And so we think: this is not another world, nor is it even a stage fantasy. Here the aspect of a shoulder or a breast is like the voice of an actress delivering Racine’s words: we have seen and heard them in different situations. This is simply the world ordered beyond any previous imagining.
Which brings us to the crux of the matter and the second discovery. Poussin’s sense of order added up to something more than an impeccable sense of composition — as we now use the term. Compare the studio works or the copies at Dulwich with the artist’s own works. On the canvas they are sometimes just as well arranged or composed. But only on the canvas. The shapes and colours and lines are ordered. But not the scene itself. In front of a Poussin one feels that he brought order to the slice of life he was painting before he even picked up a brush: that he posed his whole subject, as he might have posed a single model: that his power to organize didn’t just derive from the act of painting, but from his whole attitude to life itself. It is by this that we are elated. A Poussin is not simply evidence that a master can control his medium: it is evidence that a man has believed that man can control his fate. We have the same sense of elation in front of Renaissance artists like Piero, Mantegna, and to some extent Raphael, who was Poussin’s own star. But because Poussin was working a century later and painting had become very much more complex, Poussin’s expression of order was wider in scope. In front of a Piero we see, as it were, the blueprint of an ordered world; in front of a Poussin we see velvet, metal, flesh and the time of day all far more tangibly under control.
And now how can one explain this historically? I suspect the full explanation will upset a good many apple-carts, for clearly Poussin was simultaneously both a very reactionary and a very revolutionary artist. He was reactionary because for his subjects and for his examples — classical sculpture and the works of the mid-Renaissance — he looked backwards, and also because probably his sense of order derived from, and was sustained by, the absolutism of the France of Louis XIII and XIV. One has only to compare him to his contemporaries, such as Rembrandt, Velázquez or Galileo, to see how far he stood apart from the new subjects, the new problems and the progressive possibilities of his time.
He was a revolutionary artist, not only because his work was supremely rational — and consequently was to inspire the revolutionary classicism of David — but even more profoundly, because his determination to demonstrate the possibility of man controlling his fate and environment made his art the solitary link, in this respect, between the two periods when such a control could generally be believed in: the Renaissance and our own century. Between Poussin and Cézanne there were many works of genius, but none of them suggest an order imposed upon nature before the act of painting. Which is why Cézanne knew he had to go back to Poussin in order to continue from where Poussin had stopped.

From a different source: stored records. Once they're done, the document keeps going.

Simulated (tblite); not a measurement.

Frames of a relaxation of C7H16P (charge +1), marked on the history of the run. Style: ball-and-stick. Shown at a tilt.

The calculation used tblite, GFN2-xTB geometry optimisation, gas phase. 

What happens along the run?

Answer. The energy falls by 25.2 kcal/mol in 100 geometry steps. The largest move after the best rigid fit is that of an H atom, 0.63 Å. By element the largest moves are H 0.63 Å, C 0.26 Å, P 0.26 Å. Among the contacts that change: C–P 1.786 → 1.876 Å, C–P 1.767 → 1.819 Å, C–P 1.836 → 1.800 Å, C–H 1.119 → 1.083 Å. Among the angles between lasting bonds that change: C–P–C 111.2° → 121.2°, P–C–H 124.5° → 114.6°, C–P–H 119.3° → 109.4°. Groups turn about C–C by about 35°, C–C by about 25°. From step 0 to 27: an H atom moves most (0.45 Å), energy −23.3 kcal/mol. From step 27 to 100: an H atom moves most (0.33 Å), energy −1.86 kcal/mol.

Poussin’s system of order was static — however much energy his figures may imply. Look at The Triumph of David. If, as a result of the implied movement of the triumphal procession, we reckon with new consequences and changed circumstances, the whole unity of the picture falls to bits. What happens when the procession moves on and the head of Goliath no longer coincides with the robes of the spectator behind, and the folds of those robes no longer echo the victorious arm of David? For this reason Poussin could not deal with the constantly moving dynamic forces of nature, as expressed in full, open landscapes; he then had to let in mystery, the unknowable. His struggle, with inadequate means, to avoid doing this is very moving. In A Roman Road he tries desperately to keep everything under control: he emphasizes the straight edge of the man-made road, he makes as much as he can of the calculated angles of the church roof, he disposes the small figures in their telling, clear poses, but the evening light making shadow chase shadow, the sun going down behind the hills, the awaited night — these are too much for him. For Poussin there was chaos beyond the town walls, beyond the circle of learning — as there was bound to be until it was realized that human consciousness had as material a basis as nature itself.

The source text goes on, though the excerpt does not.